DOWNTOWN--Last Friday morning, at approximately 10:15, Edwin Reyes Espinoza raised his hand and became a citizen of the United States.  Over 500 people witnessed the event at the Convention Center as 153 people from 42 different countries recited the oath that finalized the citizenship process.  

Those who frequent the Flying Star on Central Ave. or the Cosmo Tapas Restaurant know his face.  Edwin is one of the hardest working people in the world, holding down two jobs and putting a lot of effort into both of them.  He never seems to stop moving.

The Larger Family
Four of us who are regular early morning customers at the Flying Star attended the naturalization ceremony.  We are all part of a larger family.  We talk together almost every morning, and know each other by name.  So when Edwin's ceremony came, there was no question that all of us would go.

Edwin had others in the audience.  His sister, her husband, and another Filipino couple were there.  Leo, his manager from Cosmo Tapas was there with his wife Gina Marselle…as well as Melissa Fender, a manager from the Central Ave. Flying Star.  And we were there:  Bob Martin, Wayne Bower, Sam Pillsbury, and Yours_Truly.

I Stopped Myself
But I must say, I was surprised by the size of the crowd.  Apparently around two hundred people each month go through the citizenship ceremony here in Albuquerque.  It seemed that about half the applicants came from Mexico; the rest were from all over the world:  France, China, Cameroon, and dozens of other countries near and far.

And absolutely nothing could have prepared me for the emotional nature of the event.  I did not cry, but only because I stopped myself.  Families were changed that Friday morning.  The lives of both the living and the yet unborn were changed forever as we stood there in downtown Albuquerque's Convention Center.

A Different History
It wasn't the ceremony which put that lump in my throat.  A federal bankruptcy judge presided over the ceremony.  A lady from his church spoke briefly about "volunteerism."  President Obama said a few prerecorded words on a video display.  No, it was something that everybody who was there already knew:  those families would never be the same.  Their children, their grandchildren, their children generations from now would have a different history because of what happened that morning.

This was not fiction; this was not a political pronouncement; this was not "reality TV."  This was Life itself, playing out around family tables, in night classes, and now in a second-story hall in the East Complex.  Sometimes we can change the future…Edwin did.

The Bottom of a Ship
Nobody knows what the future holds when embarking on an adventure this big.  My own grandmother came to America in the bottom of a ship from Sweden.  She was a teenage maid to a passenger above decks.  Sam Pillsbury told me one of his ancestors came here rather than being tried for "crimes and misdemeanors" against the English Crown in the middle of the 17th century.  What a multi-generational journey they started!

What a Morning
And Edwin Reyes Espinoza, posing with friends and relatives at the end of the ceremony, looking off into the future of a new country, having passed tests on its language, politics, people, and history…Edwin Reyes Espinoza now becomes a living part of those things he studied.  Congratulations Edwin!  All the best.  

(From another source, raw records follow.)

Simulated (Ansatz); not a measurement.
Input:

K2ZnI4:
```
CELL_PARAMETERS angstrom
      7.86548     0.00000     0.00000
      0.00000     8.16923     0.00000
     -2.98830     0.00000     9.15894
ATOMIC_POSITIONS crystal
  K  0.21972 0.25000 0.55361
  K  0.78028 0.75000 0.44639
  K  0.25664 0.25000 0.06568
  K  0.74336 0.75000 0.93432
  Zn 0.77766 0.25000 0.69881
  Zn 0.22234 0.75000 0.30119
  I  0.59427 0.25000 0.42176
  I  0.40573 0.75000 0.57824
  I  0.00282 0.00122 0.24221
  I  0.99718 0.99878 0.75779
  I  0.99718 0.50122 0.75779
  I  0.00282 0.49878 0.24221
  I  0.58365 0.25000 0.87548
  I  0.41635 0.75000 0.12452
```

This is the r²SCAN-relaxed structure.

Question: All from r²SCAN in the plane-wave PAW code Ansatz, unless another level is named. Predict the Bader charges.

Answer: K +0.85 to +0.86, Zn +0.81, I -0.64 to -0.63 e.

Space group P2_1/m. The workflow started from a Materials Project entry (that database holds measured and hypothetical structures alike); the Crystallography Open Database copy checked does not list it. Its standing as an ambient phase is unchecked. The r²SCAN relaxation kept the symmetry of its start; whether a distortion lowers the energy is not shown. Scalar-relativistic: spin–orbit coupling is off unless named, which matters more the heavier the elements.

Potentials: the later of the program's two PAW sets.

What a morning.  What a life.  And what an honor to have witnessed it.

Views: 434

Comment by Adelita on January 29, 2013 at 12:03pm

Johnny...what a wonderful experience and a wonderful story.  Thank you. 

Comment by Monica on January 29, 2013 at 3:56pm

I'm glad you shared this with us. It's very touching.

Comment by Clifton Chadwick on January 29, 2013 at 5:53pm

My ex was naturalized several years ago - thanks for bringing back those wonderful memories.

Comment by Michelle Meaders on January 30, 2013 at 12:20am

I've been there for the League of Women Voters. In the receiving line afterward, we hand them a Voter Registration form.  Did you notice that one of the songs they sing is "This Land is My Land"?  The program doesn't credit Woody Guthrie, though.

Comment by K on January 30, 2013 at 9:04am

Johnny, another great story about something many of us are unaware.  Many of us take for granted our citizenship. Yet for many would be citizens, such as Edwin, the opportunity of becoming a citizen is a wonderful experience that changes lives.  It exemplifies how many undocumented people in this country live their lives; hard working, law abiding, and contributing members of society.  The opportunity for citizenship for ALL to achieve hopefully will happen soon.

By the way, I always felt that Guthrie's "This Land is Your Land" is the better choice for our National Anthem instead of "God Bless America".  Nice to know that it is sung at the program.

Comment by Margaret Randall on February 3, 2013 at 8:30am

Congratulations, Edwin! Wish we could have been there.

Comment by Izquierdo on February 4, 2013 at 10:41am

Bienvenidos, Edwin Reyes. This is indeed an overlooked ceremony. The brief TV coverage from time to time does not do justice to the size, emotion, scope and complexity of these events. The news media should cover them hard, especially local electronic and newsprint publications like the Alibi and Duke City Fix. The daily just doesn't seem to understand what readers today want. Even in the special editions forplaces like Rio Rancho they fall short. Newspapers in towns like Socorro, Magdalena, Carrizozo, Las Vegas, seem to know instinctively how to find nuggets of news and please their readers. Maybe it's easier in small cities where everyone knows everybody. But I think of the stories that never get covered, like the pie cooking contests at the state fair, a new feature at a museum.